News Release

Current takes a surprising path in quantum material

Peer-Reviewed Publication

Cornell University

ITHACA, N.Y. -- Cornell researchers used magnetic imaging to obtain the first direct visualization of how electrons flow in a special type of insulator, and by doing so they discovered that the transport current moves through the interior of the material, rather than at the edges, as scientists had long assumed.

The finding provides new insights into the electron behavior in so-called quantum anomalous Hall insulators and should help settle a decades-long debate about how current flows in more general quantum Hall insulators. These insights will inform the development of topological materials for next-generation quantum devices.

The team’s paper, “Direct Visualization of Electronic Transport in a Quantum Anomalous Hall Insulator,” published Aug. 3 in Nature Materials. The lead author is Matt Ferguson, Ph.D. ’22, currently a postdoctoral researcher at the Max Planck Institute for Chemical Physics of Solids in Germany.

The project, led by Katja Nowack, assistant professor of physics in the College of Arts and Sciences and the paper’s senior author, has its origins in what’s known as the quantum Hall effect. First discovered in 1980, this effect results when a magnetic field is applied to a specific material to trigger an unusual phenomena: The interior of the bulk sample becomes an insulator while an electrical current moves in a single direction along the outer edge. The resistances are quantized, or restricted, to a value defined by the fundamental universal constant and drop to zero.

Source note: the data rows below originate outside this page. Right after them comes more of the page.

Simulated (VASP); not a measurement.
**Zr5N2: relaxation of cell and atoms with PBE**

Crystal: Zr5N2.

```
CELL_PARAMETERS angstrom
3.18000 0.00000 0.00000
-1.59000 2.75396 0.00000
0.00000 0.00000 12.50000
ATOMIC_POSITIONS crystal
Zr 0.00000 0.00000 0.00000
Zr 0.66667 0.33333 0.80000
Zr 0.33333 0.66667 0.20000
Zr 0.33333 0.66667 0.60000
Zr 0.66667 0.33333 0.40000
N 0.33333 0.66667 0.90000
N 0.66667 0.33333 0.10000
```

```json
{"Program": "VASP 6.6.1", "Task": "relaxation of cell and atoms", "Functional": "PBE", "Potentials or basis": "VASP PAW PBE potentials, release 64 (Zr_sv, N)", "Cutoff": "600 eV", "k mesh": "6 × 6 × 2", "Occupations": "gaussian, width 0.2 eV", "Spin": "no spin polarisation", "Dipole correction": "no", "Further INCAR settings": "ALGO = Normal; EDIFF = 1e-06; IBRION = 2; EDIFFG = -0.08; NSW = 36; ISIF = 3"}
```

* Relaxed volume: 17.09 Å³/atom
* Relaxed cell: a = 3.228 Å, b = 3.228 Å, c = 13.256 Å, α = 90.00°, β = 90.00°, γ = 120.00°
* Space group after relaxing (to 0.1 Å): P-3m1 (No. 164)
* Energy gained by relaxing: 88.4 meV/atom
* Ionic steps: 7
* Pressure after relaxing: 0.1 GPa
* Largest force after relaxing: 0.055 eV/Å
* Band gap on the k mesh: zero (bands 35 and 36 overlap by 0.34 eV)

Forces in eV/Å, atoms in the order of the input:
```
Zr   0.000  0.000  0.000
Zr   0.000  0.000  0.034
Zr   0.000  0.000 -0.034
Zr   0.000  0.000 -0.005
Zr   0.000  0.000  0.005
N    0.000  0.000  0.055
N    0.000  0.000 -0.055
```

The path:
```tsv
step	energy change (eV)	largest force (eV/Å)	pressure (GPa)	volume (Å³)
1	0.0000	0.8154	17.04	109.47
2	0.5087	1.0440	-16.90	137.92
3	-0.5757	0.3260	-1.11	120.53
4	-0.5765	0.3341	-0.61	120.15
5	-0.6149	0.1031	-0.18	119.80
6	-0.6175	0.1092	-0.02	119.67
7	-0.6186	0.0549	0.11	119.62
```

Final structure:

A quantum anomalous Hall insulator, first discovered in 2013, achieves the same effect by using a material that is magnetized. Quantization still occurs and longitudinal resistance vanishes, and the electrons speed along the edge without dissipating energy, somewhat like a superconductor.

At least that is the popular conception.

“The picture where the current flows along the edges can really nicely explain how you get that quantization. But it turns out, it’s not the only picture that can explain quantization,” Nowack said. “This edge picture has really been the dominant one since the spectacular rise of topological insulators starting in the early 2000s. The intricacies of the local voltages and local currents have largely been forgotten. In reality, these can be much more complicated than the edge picture suggests.”

Only a handful of materials are known to be quantum anomalous Hall insulators. For their new work, Nowack’s group focused on chromium-doped bismuth antimony telluride – the same compound in which the quantum anomalous Hall effect was first observed a decade ago.

The sample was grown by collaborators led by physics professor Nitin Samarth at Pennsylvania State University. To scan the material, Nowack and Ferguson used their lab’s superconducting quantum interference device, or SQUID, an extremely sensitive magnetic field sensor that can operate at low temperatures to detect dauntingly tiny magnetic fields. The SQUID effectively images the current flows – which are what generate the magnetic field – and the images are combined to reconstruct the current density.

“The currents that we are studying are really, really small, so it’s a difficult measurement,” Nowack said. “And we needed to go below one Kelvin in temperature to get a good quantization in the sample. I’m proud that we pulled that off.”

When the researchers noticed the electrons flowing in the bulk of the material, not at the boundary edges, they began to dig through old studies. They found that in the years following the original discovery of the quantum Hall effect in 1980, there was much debate about where the flow occurred – a controversy unknown to most younger materials scientists, Nowack said.

“I hope the newer generation working on topological materials takes note of this work and reopens the debate. It’s clear that we don’t even understand some very fundamental aspects of what happens in topological materials,” she said. “If we don’t understand how the current flows, what do we actually understand about these materials?”

Answering those questions might also be relevant for building more complicated devices, such as hybrid technologies that couple a superconductor to a quantum anomalous Hall insulator to produce even more exotic states of matter.

“I’m curious to explore if what we observe holds true across different material systems. It might be possible that in some materials, the current flows, yet differently,” Nowack said. “For me this highlights the beauty of topological materials – their behavior in an electrical measurement are dictated by very general principles, independent of microscopic details. Nevertheless, it’s crucial to understand what happens at the microscopic scale, both for our fundamental understanding and applications. This interplay of general principles and the finer nuances makes studying topological materials so captivating and fascinating.”

Co-authors include doctoral student David Low; and Penn State researchers Nitin Samarth, Run Xiao and Anthony Richardella.

The research was primarily supported by the U.S. Department of Energy’s Office of Basic Energy Sciences, Division of Materials Sciences and Engineering.

Material growth and sample fabrication was supported by the 2D Crystal Consortium – Materials Innovation Platform (2DCC-MIP), which is funded by the National Science Foundation, at Penn State.